Especially American writers - everything is happening in allegory for modern day America, still remember the moment I stopped playing Pillars of Eternity 2: one of NPCs, fisherman from carribean-like village, started ranting about horrors of colonization, but from the position of progressive college freshman.
Funnily enough, I have the exact opposite complaint as you about how Pillars of Eternity II handled colonialism:
The fisherman was, from what I recall, trying to get his land back after his village was effectively made to sign a predatory deal with a colonial company backed by a large state: Perhaps you may take issue with the exact way and nuance of how the fisherman said it, but right there that's establishing an interesting theme of colonialism.

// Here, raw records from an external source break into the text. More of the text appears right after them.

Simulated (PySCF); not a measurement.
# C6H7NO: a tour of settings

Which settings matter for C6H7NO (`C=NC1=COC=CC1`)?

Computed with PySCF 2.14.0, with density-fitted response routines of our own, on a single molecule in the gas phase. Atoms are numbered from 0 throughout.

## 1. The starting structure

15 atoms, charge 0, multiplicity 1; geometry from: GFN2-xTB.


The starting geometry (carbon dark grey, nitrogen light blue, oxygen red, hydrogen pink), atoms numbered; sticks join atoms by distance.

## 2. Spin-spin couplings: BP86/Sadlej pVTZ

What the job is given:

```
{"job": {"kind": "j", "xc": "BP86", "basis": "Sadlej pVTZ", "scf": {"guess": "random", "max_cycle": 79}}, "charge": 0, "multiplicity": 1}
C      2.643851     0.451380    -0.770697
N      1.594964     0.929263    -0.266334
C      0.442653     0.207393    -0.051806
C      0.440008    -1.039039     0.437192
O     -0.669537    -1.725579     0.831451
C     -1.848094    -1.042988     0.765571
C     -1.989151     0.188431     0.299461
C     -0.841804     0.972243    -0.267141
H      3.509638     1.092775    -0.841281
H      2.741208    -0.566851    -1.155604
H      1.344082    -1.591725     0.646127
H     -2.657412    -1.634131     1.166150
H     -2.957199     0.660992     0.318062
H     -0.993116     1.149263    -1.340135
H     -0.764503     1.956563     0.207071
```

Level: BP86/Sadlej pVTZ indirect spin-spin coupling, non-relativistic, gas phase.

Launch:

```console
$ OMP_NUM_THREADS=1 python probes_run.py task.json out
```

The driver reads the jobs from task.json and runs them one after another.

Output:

Whenever I think of how POE II handled colonialism, I think of MrBTongue's video on discomfort, where he argues the point that a lot of video games try and give the veneer of moral ambiguity, but stop right before the point it becomes uncomfortable, because too much moral ambiguity would make the player hesitate, whereas embracing the uncomfort is a positive
A big part of the issue I take with POE II's writing, is it doesn't portray
enough of an anti-colonialist struggle, nor enough of colonialism as a system of power, which makes it feel kinda just hollow and tacked on. I feel a large part of the reason for this is that Obsidian figured "We need to make this game morally grey and with different factions all with their own flaws, therefore we can't go overboard"
Real world history is incredibly brutal, but Pillars of Eternity 2 feels like it's toning down the brutality of systems of power in order to make it seem more morally grey and like all of the factions have a point. How I would have written it would have been more among the lines of
1. Make slavery an active persistent problem in the Valian Republics that's an issue throughout all their colonies, rather than an underground illegal business practice. Don't make it all doom and gloom, I'm sure there are some Valian Abolitionists, but the horrors of slavery come from precisely the fact that it was a completely normalised and above ground, so making it as this shady side business the Valians are engaging in kinda makes it lose some of it's bite.
2. Actually take measures to emphasise violent occupation. Like ok so part of the factional conflict is that the Valians are they're a trading company that's exploiting local for profits, as opposed to Rauatai which has a burgeoning nationalism, which wants to violently unify the Aumau people in to a singular nation state. This is incredibly interesting on a surface level, but the problem is they're not willing to fully emphasise the violence that the worldviews these people have will inevitably involve
Like, this could be fairly easy: Show far more of the actual conquest that Rauatai is engaged in, and make it an active choice to help them conquer nearby tribes. In the case of the Valians, have them get you to protect their property from the violence of locals, only to find out the land their property is on was taken from the locals in some dodgy exploitative trading agreement.
3. Have the Huana seem more genuinely resentful. They should feel like a culture that's trying to avenge a massive cultural trauma gained from their loss of sovereignity to foreign occupation, not just weird traditionalists.
4. Have the pirate ending seem far more like a fragile social order, like it could potentially collapse if any of the major factions made a move.
There's already in my mind, plenty of interesting questions that could be asked in POE2. The Valian Republics are on the verge of a scientific revolution with a new type of technology, Rauatai looks like a potential Industrial Powerhouse, held back only by it's seasonal storms stopping it from creating the agricultural base necessary for full industrialisation.
The game could ask you "Do you think it's the right way forwards to choose one of these potential futures, either the technologies that come from Industrialisation, or from the unique Animancy Soul Machines that this universe have, and thus choose a potential progress for this universe, if the cost is having to enable violent systems of power". It would ask questions of how much the player values technological progress and industrialisation, over the self-determination and national sovereignty of peoples, and whether they think violent occupation is acceptable as a means to an end. On the other end it could ask how far colonised people can go in trying to overthrow their oppressors: What happens to all the Valians and Rauataians who live in the Deadfire after the systems protecting them break down?
And it would feel like it would have genuine moral weight, since the game wouldn't be playing around with how brutal all the major players involved are.
Instead we have a game where all the factions feel vaguely friendly with a few minor flaws. This doesn't feel like having to choose out of a series of different violent systems of power, ones where their values don't necessarily align with your own, and thus question in the process where your values lie. It feels like choosing between a series of equally moraly grey endings because they haven't really thought about how to make the questions being asked have any actual weight.